📊

Understanding Sampling Distributions and Inference

Oct 5, 2024

Lecture Notes: Sampling Distributions and Statistical Inference

Announcements

  • Next course project posted on Canvas under the module section.
  • Focus: One-sample T-test and QQ plot.
  • Includes tasks like making histograms, calculating basic statistics.

Sampling Distributions

  • Concept of Sampling Distribution:

    • Derived from taking multiple samples from a population and calculating the mean of each sample.
    • If you repeatedly collect samples and calculate their means, a distribution of these means forms (sampling distribution of the mean).
    • This distribution tends to be normal even if the population distribution is skewed.
  • Example in R:

    • Creation of a skewed population.
    • Sampling of size 10 repeatedly to show the progression of the sampling distribution towards normality.
    • As sample size increases, the distribution of sample means becomes more normal.

Central Limit Theorem (CLT)

  • Definition:

    • States that the sampling distribution of any statistic becomes normal as the sample size increases.
  • Criteria for CLT to Hold:

    • Samples must be independent.
    • Observations should be randomly collected.

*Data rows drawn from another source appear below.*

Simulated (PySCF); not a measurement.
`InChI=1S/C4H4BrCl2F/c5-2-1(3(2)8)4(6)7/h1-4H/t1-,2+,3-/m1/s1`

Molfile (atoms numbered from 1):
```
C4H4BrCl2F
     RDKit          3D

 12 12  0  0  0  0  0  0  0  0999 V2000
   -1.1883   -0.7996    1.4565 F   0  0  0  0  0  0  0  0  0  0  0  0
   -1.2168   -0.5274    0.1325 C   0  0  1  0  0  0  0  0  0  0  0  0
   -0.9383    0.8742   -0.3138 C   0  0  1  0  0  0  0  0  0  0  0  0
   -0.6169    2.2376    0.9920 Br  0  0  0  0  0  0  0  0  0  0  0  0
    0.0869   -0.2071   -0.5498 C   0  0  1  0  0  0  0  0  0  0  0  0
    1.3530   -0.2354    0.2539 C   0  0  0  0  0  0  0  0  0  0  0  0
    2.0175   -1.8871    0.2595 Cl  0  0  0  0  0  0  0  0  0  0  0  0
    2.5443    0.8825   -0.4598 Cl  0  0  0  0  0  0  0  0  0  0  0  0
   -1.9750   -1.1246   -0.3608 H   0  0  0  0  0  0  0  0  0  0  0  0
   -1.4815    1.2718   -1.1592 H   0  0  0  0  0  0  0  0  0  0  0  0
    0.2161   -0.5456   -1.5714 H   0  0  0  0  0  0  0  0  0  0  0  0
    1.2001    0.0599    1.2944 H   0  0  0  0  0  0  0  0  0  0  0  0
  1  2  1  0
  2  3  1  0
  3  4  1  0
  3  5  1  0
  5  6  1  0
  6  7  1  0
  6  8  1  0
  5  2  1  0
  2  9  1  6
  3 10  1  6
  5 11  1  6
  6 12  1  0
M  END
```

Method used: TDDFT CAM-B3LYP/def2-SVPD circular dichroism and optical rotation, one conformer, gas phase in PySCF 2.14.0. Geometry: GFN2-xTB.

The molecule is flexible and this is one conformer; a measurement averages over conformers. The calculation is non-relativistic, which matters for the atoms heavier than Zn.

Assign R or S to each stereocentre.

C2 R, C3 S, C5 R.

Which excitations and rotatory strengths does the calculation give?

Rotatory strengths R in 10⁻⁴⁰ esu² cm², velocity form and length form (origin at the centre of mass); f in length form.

Importance of Sampling Distribution

  • Mean of Sampling Distribution vs Population Mean:

    • The mean of the sampling distribution equals the population mean.
    • The sample mean is an unbiased estimate of the population mean.
  • Standard Error:

    • Defined as the standard deviation of the sampling distribution.
    • Indicates natural fluctuations or error from sample to sample.

Standard Error and Confidence Intervals

  • Standard Error (SE) Calculation:

    • Formula: SE = Population Standard Deviation / √Sample Size
    • In practice, use sample standard deviation since population standard deviation is often unknown.
  • Confidence Interval (CI):

    • A range of values likely to contain the true population mean.
    • Calculated using the standard error.
  • Implications of Sample Size:

    • Larger sample sizes reduce standard error and result in narrower confidence intervals (more precise estimates).

Challenges in Practical Research

  • In real-world scenarios, researchers often have only one sample.
  • True population standard deviation is usually unknown.
  • Solution: Use sample standard deviation to estimate population standard deviation.

T-Distribution

  • Introduction to T-Distribution:

    • Used when sample sizes are small (less than 1000).
    • Heavier tails than normal distribution.
    • Developed for estimating population parameters when sample sizes are small.
  • Example Using T-Distribution:

    • Scenario: Researcher claims college students spend 9 hours a day on phones.
    • Small sample size collected, leads to calculation of sample mean and standard deviation.
    • Use T-distribution to estimate confidence interval and evaluate the claim.
  • Historical Context:

    • Developed by William Gosset at Guinness Brewery under pseudonym "Student".
    • Addressed issues with small sample sizes using a normal distribution.

Summary

  • Recap:

    • Importance of sampling distributions in statistical inference.
    • Use of central limit theorem to justify normality assumption.
    • Variability in sample estimates captured by standard error.
    • Confidence intervals provide a range for the likely population mean.
  • Transition to T-Distribution:

    • Solution to problems with small sample sizes by using T-distribution as a model.